LIHUE — Violet Asuncion loves taking part in the Kauai Performing Arts Center program.
But she, along with a handful of other students and thespians, wouldn’t mind a larger space to rehearse.
Namely, they want Kauai High School’s music room R3. But the space with acoustic-friendly walls is used for teacher meetings, storage and other gatherings, which leaves the performers looking elsewhere.
“It was really disheartening to hear that we would not be able to use it,” Asuncion, a KHS junior, said. “I feel like the arts should be considered as vital as any other school subject.”
R3 isn’t allowed for student use, said KPAC board member Lisa Pollak.
This has left several students, who believe they should have a suitable classroom in which to practice the accredited KPAC course, frustrated.

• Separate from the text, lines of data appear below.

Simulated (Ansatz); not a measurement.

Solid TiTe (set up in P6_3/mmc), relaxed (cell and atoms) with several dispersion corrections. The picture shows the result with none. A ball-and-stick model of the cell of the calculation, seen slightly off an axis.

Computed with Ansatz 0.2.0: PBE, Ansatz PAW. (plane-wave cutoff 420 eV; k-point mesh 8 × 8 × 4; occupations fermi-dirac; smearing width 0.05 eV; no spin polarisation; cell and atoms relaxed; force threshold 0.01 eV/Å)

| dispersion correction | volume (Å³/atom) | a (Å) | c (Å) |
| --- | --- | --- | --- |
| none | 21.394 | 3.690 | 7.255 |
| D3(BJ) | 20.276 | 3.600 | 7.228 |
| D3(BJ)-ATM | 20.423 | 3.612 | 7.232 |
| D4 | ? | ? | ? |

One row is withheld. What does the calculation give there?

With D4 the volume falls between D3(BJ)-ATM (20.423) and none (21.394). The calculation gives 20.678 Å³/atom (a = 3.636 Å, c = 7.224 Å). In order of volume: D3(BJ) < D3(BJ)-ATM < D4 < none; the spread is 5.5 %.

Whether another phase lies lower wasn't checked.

“I think it’s very unfair especially since it was designed as a music practicing room,” Asuncion said. “I think that’s very unjust and just not cool, basically.”
KPAC, a program that has run for over 20 years, is a designated learning center for the arts created through the Department of Education. Kauai High School is its designated host school.
Board members and students have been asking for permission to use the room for two and a half years, they said. Students were given permission to use R3 for their fall production last year but have since been unable to utilize the room.
Pollak said she and others have asked Kauai High School Principal Anne Kane and Kauai District Superintendent Bill Arakaki for access to the room through letters and meetings but said their requests were denied.
Arakaki said he hasn’t denied access to R3 for students, but is working with others to find a suitable location for KPAC students to practice in the after-school program.
“The rooms are being used by teachers and others during the day so we need to take care of these logistical matters before approving use of the facilities,” Arakaki wrote in an email. “Supporting our students is of our top priority and we definitely will keep this in the forefront when making the decisions related to this matter.”
He pointed out that the room was constructed as a band room for Kauai High and Intermediate School and used as a choir room when Chiefess Kamakahelei Middle School opened.
But due to staffing and enrollment changes, the room was converted by the school for meetings, testing, training, professional development and office space for school curriculum, coaches and staff.
“First and foremost, classrooms are used to support instruction during the school day,” he wrote, adding he and KHS want to keep options on location open for the best interest of all involved. “I am continuing to collaborate with our high school administrators on the issue of the location for the practice and performances for our KPAC program.”
Kane didn’t return messages seeking comment.
KPAC members and students said they aren’t looking for the exclusive use of any school classroom on campus but prefer R3 as its ceiling height allows the room to be properly lit for productions. R3 is described is designed as a soundproof room featuring an additional, smaller, private practice room.
KPAC board member Patricia McGrath said KPAC requires a larger space for performances in order to store the expensive equipment used by the taxpayer-funded program.
“There is a requirement within the DOE charter that requires it to provide an appropriate facility for classes for students,” she said. “It’s the board’s contention that the DOE hasn’t done this for this program.”
Students are practicing in a smaller classroom on campus, but have to carry equipment and props halfway across campus to group rehearsal and back again.
“Students should not be having to do this to participate in a credited class,” McGrath said. “That equipment should be in a place where students can access it.”
Pollak and McGrath said 30 to 50 students take part in KPAC, but including stage help, producers and ticket sellers, more than 100 are involved in a performance.
“I’m extremely frustrated with it,” McGrath said. “We have followed all of the usual protocols and procedures. This shouldn’t be as difficult as it has been.”
KPAC students also created a video voicing their frustrations at not being able to use R3 and the demands they experience preparing for performances. They said KPAC rented Kauai Community College’s Performing Arts Center for $7,500 in 2012 to practice.
Video editor and Kapaa High School senior Sara Morimoto hopes KPAC will be able to use the facilities.
“I would definitely like to be able to rehearse in it for second semester rather than in a classroom,” she said. “I joined KPAC when I was in the ninth-grade in the fall and ever since then it’s been a big part of my life.”